In this article we will try to create a strategy thanks to a macroeconomic variable, the US Consumer Price Index (CPI), which is one of the main indicators used to measure US inflation. We act as an equity portfolio manager, who wants to add alpha to its fund through better sector allocation.

Our investment rationale is simple. We have observed that in periods of high or low inflation, equities have dispersed performance. For example, when the price of oil rises, energy stocks tend to benefit. We feel that the equity sectors are not equal when it comes to inflation levels and trends.

We measure inflation by the CPI growth rate, what we call “CPI Year on Year growth” (CPI YoY). We decide to use a simple signal and manually define 4 inflation regimes, based on the difference between CPI YoY versus its 12M average – and the 12M CPI YoY rate of change.

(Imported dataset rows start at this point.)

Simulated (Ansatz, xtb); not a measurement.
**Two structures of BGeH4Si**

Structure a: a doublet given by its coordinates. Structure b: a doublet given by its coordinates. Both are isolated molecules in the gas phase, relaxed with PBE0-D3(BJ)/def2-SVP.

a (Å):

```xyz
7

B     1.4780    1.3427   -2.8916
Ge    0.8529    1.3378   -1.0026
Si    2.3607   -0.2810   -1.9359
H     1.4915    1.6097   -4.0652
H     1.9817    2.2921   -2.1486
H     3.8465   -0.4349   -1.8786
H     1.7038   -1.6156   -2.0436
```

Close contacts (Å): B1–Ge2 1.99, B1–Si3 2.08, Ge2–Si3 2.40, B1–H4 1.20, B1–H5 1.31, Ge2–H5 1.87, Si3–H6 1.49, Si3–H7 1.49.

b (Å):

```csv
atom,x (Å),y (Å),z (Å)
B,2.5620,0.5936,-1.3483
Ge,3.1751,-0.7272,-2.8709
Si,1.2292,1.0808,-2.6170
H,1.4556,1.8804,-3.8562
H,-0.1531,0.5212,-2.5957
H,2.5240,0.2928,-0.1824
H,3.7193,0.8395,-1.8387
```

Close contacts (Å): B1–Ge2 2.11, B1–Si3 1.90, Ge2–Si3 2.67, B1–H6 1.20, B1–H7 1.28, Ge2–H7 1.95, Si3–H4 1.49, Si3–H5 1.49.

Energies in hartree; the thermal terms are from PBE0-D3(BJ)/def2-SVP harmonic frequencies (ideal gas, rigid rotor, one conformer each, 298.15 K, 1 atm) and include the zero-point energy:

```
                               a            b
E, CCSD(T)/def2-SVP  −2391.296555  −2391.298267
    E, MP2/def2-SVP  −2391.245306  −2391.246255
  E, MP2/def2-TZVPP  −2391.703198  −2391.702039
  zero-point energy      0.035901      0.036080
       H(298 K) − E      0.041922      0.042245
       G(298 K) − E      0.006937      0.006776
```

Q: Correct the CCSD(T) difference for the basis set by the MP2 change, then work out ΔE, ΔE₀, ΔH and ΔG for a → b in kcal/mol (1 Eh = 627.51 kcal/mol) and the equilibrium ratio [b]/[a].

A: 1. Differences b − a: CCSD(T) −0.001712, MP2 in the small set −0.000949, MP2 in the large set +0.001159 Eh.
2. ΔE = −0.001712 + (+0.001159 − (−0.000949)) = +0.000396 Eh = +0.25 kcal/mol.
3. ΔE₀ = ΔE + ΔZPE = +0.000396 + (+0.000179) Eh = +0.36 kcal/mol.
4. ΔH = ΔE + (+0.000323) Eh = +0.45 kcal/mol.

Regimes	CPI YoY – CPI YoY 12M average	CPI YoY 12M rate of change	Frequency
1 – Lower than average & Falling	–	–	42.4%
2 – Lower than average & Rising	–	+	8.8%
3 – Higher than average & Falling	+	–	6.3%
4 – Higher than average & Rising	+	+	42.5%

To this extent, we will analyze the behavior of equity sectors through time and inflation regimes, in order to generate adequate allocations for each inflation regime. These allocations will simply follow a ranking weighting scheme and will be implemented at the close of the effective CPI release date, which is historically provided by FRED, rather than the official month-end date which would add a forward-looking bias.

Now let’s collect the data we need.

First for CPI data, we will retrieve it from the US Federal Reserve’s Economic Database called FRED.

There are already python libraries that make it easy to request data from this source, but for demonstration purposes, we coded a small class called “FredAPI” to get the data ourselves.

For the equity sector return data, we will use the Fama/French data library. There, you can find data on the well-known FF equity factors but also on equity sectors. As for the FRED API, we coded a small class, called “FFData”, to request data we need. We download the FF-5 Factors daily returns and also the 10-industry daily returns that will represent our equity sectors.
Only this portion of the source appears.